Look, maybe the problem is that a lack of education is responsible for my ignorance of american attempts to restrict chinese economic growth.

I don't think it's a lack of education. Until very recently there was no reason or incentive for Americans to care about what the Chinese think. And until now there's been no reason for American media or policy wonks to represent Chinese perspectives.

WW2 -> chicoms defeat republican china -> korean war (attempt to constrain china's hard power, not economic power)

From 1949 until Nixon, the US maintained a comprehensive embargo on China (through CoCOM/CHINCOM, which is even stricter than against the Soviets). You can frame that as anti-communism and constraining hard power, but it absolutely hurt and was meant to hurt the Chinese economy, which was already reeling from internal mismanagement and near-total isolation from the productive world. It's hard to imagine a country acting militarily against another without also acting economically, right? I'm not assigning blame here, because China did align with the Soviets.

sino-soviet split (leading to us/china rapproachment) -> vietnam war (again, not an attempt to restrain china's economic power specifically) -> nixon goes to china -> US/chinese economic alignment (including chinese stealing american IP) -> modern worsening of relations.

A few things worth noting in this timeline.

There is a genuine window of collaboration, after Nixon and most notably during the Reagan era.

In 1989 after Tiananmen the US and the west placed comprehensive sanctions against China. The US suspended military sales, blocked World Bank loans to China, and imposed restrictions on technology transfer. Some of these were never fully lifted to start with.

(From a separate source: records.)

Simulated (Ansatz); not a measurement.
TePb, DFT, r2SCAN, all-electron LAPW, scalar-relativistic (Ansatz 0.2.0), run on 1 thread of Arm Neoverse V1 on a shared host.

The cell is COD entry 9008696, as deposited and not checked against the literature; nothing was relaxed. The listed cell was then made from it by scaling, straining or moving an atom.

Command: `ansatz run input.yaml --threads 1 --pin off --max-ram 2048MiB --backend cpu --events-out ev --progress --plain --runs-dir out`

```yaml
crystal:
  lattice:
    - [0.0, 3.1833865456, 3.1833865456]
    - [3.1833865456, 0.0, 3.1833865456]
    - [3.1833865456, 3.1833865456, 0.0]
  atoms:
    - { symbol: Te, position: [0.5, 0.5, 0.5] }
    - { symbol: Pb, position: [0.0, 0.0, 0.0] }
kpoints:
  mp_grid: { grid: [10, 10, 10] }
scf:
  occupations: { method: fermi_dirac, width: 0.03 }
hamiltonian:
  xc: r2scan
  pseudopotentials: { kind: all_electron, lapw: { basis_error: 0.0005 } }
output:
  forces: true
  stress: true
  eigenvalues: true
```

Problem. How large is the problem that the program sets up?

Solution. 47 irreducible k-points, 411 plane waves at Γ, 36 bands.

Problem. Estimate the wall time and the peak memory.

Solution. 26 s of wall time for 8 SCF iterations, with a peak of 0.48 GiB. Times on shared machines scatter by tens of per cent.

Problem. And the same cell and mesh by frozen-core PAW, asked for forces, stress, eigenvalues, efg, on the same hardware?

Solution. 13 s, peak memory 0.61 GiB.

In 1996, CoCOM, a Cold War era economical sanction against the eastern bloc, was succeeded by the Wassenaar Arrangement, which continues to prohibit a wide range of goods and technology sales to China. So even during the period of supposed "economic alignment," the US and its allies maintained significant restrictions on technology transfer. And there are the Cox Report followed by the Wolf Amendment, which China sees as baseless.

It's also important to consider the reasons the US gives for sanctioning China, usually framed around "dual-use technologies" and "human rights abuses." Especially given how the current administration behaves, it is very difficult for us to believe that these measures are genuinely motivated by concern for human rights in China, and even if a fraction of the American policy makers did genuinely believe that, I think they're usually carrying water for the hawkish Cold War types still. They are far more easily read as a hypocritical use of human rights to justify economic encirclement. And also what exactly do Americans want China to do to lift those sanctions? Regime change is off the table, there is a period (2000-2010s) where there is genuine improvement on the human rights front, does that lift the sanctions? My reading is that nothing can result in lifting the sanctions because sanction is the point.

And one cannot expect the other party to overlook outright provocations even if not economic, most importantly US arms sales to Taiwan, especially in the period surrounding the Third Taiwan Strait Crisis. For added context: during that period the US Congress and the State Department were sending contradictory signals, which is part of why I've argued that the current worsening of relations is often an extension of domestic politics. In this case, it was the active sabotage of executive branch policy by the opposition party in Congress. One example here:

After Lee (then Taiwanese president) had decided to visit Cornell, U.S. Secretary of State Warren Christopher assured PRC Foreign Minister Qian Qichen that a visa for Lee would be "inconsistent with [the U.S.'s] unofficial relationship [with Taiwan]." However, the humiliation from Lee's last visit caught the attention of many pro-Taiwan figures in the U.S. and this time, the United States Congress acted on Lee's behalf. The lobbying firm Cassidy & Associates worked to obtain Congressional support for the visit.[2] In May 1995, a concurrent resolution asking the State Department to allow Lee to visit the U.S. passed the House on 2 May with a vote of 396 to 0 (with 38 not voting), and the Senate on 9 May with a vote of 97 to 1 (with 2 not voting).[3] The State Department relented on 22 May 1995. Lee spent 9–10 June 1995 in the U.S. at a Cornell alumni reunion.[1]

Edit: and this soured the relationship from the very beginning. Another example of the president's policy being sabotaged by opposition.

Things like this happens multiple times and I don't want to list them all. Just to show you that from the Chinese perspective it is difficult to trust the Americans, because when you negotiate with Americans you cannot guarantee that the other branches of the government, or the next government, will honor their promises. I think Iran understands that pretty well by now.

Again I think this particular practice of finding out who shoot first is unproductive. I think for China and the US, we're roughly even. And more importantly moving on is to find common ground and collaborate, which I think has great potentials.

I'll concede this argument, thank you for the history lesson and for citing your sources.